Artlist Max Gives Creators One Place to Get All Their Stock Assets—But Is It Worth the Cost?

Credit: Artlist
The reimagined monthly subscription offers assets for music, stock footage, sound effects, templates, and custom plugins. 

Video asset portal Artlist has announced what it’s describing as the “ultimate all-in-one subscription for video creators.” Dubbed “Artlist Max,” the new monthly membership will give users access to royalty-free music, sound effects, stock footage, templates, plugins, and FX Home editing software optimized for Artlist’s catalog of media assets.

Let's take a deeper look.

New Age for Stock Assets?

“Artlist Max is a great option for creators like me who constantly need access to a lot of different assets,” said IMHO Reviews founder Vitaliy Lano. “However, if you are just looking for specific assets, you will still be able to purchase separate subscriptions such as stock footage and video templates or music and SFX,” 

Credit: Artlist

Founded in 2016, Artlist began as a royalty-free music platform for content creators looking to navigate the complicated minefield of using music for online video. Within the next six years, the portal has grown to manage over 800,000 digital assets and has expanded to include video stock footage (through its sister site Artgrid), music, sound effects, as well as templates, motion graphics, and other video assets through its partnership with FX Home.

Artlist Max promises unlimited access to all these media assets and custom plugins for Premiere Pro, After Effects, Apple FinalCut Pro, DaVinci Resolve, and other video editing apps. In the modern world, where digital content creation is the foundation for big brands and small creatives, stock assets are becoming a critical aspect of any project.

Credit: Artlist

Which Tier Is Right for you?

The new Artlist service is divided into multiple tiers, which provide a varying degree of access to individuals, teams, and enterprise levels. Let's look at them in more detail to find out which one is best for your needs. 

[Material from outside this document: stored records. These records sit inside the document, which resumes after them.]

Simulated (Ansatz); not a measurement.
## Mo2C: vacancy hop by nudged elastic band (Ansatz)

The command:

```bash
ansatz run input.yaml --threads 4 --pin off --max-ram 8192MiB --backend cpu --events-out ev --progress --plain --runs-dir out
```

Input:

  • Max Social: For $29.99, Artlist Max Social provides content creators who focus on social media assets custom-fitted to such portals as YouTube, TikTok, Instagram, Facebook, and even Podcasts. The license offers users the right to publish to one channel for each portal and link to them in their advertising. The Max Social Plan also gives users access to FXHome’s HitFilm Creator editing software.
  • Max Pro: $39.99. For $10 a month more, the Artlist Max Pro plan will provide all access to the Max Social features, plus worldwide commercial work, websites, film broadcasting rights, wedding videos, and other features. Members will be able to upgrade their stock footage to RAW/Log footage for an additional $19.92 a month. 
  • Max Teams: Starting at $68.00 a month, the Artlist Max Team plan will cover access to the Max Pro tier for between two to seven team members.
  • Max Enterprise: The Artlist Max Enterprise Tier provides assets for large companies with over 100 employees and includes everything in Max Pro, plus custom media licenses and curation services. As in the past, those interested in this tier must contact Artlist for a custom rate.

While subscription plans aren't always the best options long-term, especially if you're not turning a profit on your projects, if you're pumping out content at a regular pace, Artlist Max is a solid solution that creatives should really look into. 

All media assets and licenses are usable for the duration of the subscription.  Artlist also offers a free one-year subscription to the first 100 creators who sign up for a free Artlist Account

So what do you think? Is yet another subscription service dipping into your wallet every month of benefit for access to an unlimited number of media, sound, and musical assets?

Or is this an Adobe killer?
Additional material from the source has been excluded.